Hot potato in the school cafeteria: more districts outsource their food services, but some raise questions about personnel relations and savings

School Administrator, Sept, 2004 by Kate Beem

Even so, some opposed our move to privatize the food operation. I smiled as a couple of board members reminded us of a "failed" custodial outsourcing venture a few years earlier that in my view had been a rousing success. Admittedly, the contractor is no longer in the district, primarily because of its occasional "not quite in time" delivery system for cleaning supplies, which became the catalyst for a successful union campaign to return to local management.

As a direct result of that venture into outsourcing and the subsequent hiring of an outstanding manager who understood what not to jettison from the contractor's operation, we now have better procedures, better equipment, better spending priorities and, most importantly, cleaner buildings than ever.

Multiple Success

Our board will be much less likely to abandon its contract for food service management. Meal quality and nutritional value have improved, particularly in the a la carte line where students no longer can purchase a bag of french fries and call it a meal.

While some might suggest that food quality is subjective, there also is the undeniable fact that student participation rose in the first year by 40 percent, from 350,999 to 491,748 meals served. Participation continued to grow in year two, even after the novelty had worn off.

Finally, there is the financial picture. Meal prices haven't gone down, but they are no higher than they would have been without the private contractor, and our program is on better financial footing than at any time since 1989.
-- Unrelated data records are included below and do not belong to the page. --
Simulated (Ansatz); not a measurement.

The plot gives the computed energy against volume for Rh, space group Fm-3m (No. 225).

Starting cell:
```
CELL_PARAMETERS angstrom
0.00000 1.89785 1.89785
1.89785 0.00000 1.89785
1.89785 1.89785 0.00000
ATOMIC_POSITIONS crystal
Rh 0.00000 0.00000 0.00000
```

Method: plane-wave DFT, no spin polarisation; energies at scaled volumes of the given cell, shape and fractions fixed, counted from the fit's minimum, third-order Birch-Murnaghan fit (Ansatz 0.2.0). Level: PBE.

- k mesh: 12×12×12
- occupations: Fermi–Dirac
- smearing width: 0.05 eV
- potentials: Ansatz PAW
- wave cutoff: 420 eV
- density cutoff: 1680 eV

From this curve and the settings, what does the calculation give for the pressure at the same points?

The new program is not without challenges. Offering five meal choices every day and feeding so many children have combined to create more work. Food service employees are concerned that the increased workload has left them with less time to clean and has created stress in the workplace. A campaign in some buildings to return to a single-option menu has spawned cries from a few teachers that having so many choices is stressing 1st graders, although we have noted that most young children handle the broader array of choices on most restaurant menus with confidence and alacrity.

A New Challenge

Our next question was much tougher: Would benefits to children and the school district be sufficient to warrant moving the production side of our operation, primarily cooks and cashiers, to the contractor? Language that would give the board the right to expand the outsourcing initiative was the sole source of a standoff at the bargaining table for more than a year. The dispute brought faculty, staff and parents to school board meetings to plead with the board not to take any food service employees off the school district payroll.

Our district relies heavily on data to inform decisions. Board members wanted hard facts for this one before making a commitment.

Initially, our search of literature found little information on the topic of outsourcing beyond the propaganda of organizations on two extremes of the issue--those claiming outsourcing is one of the greatest evils in our society and those believing privatization to be the solution to all government inefficiencies.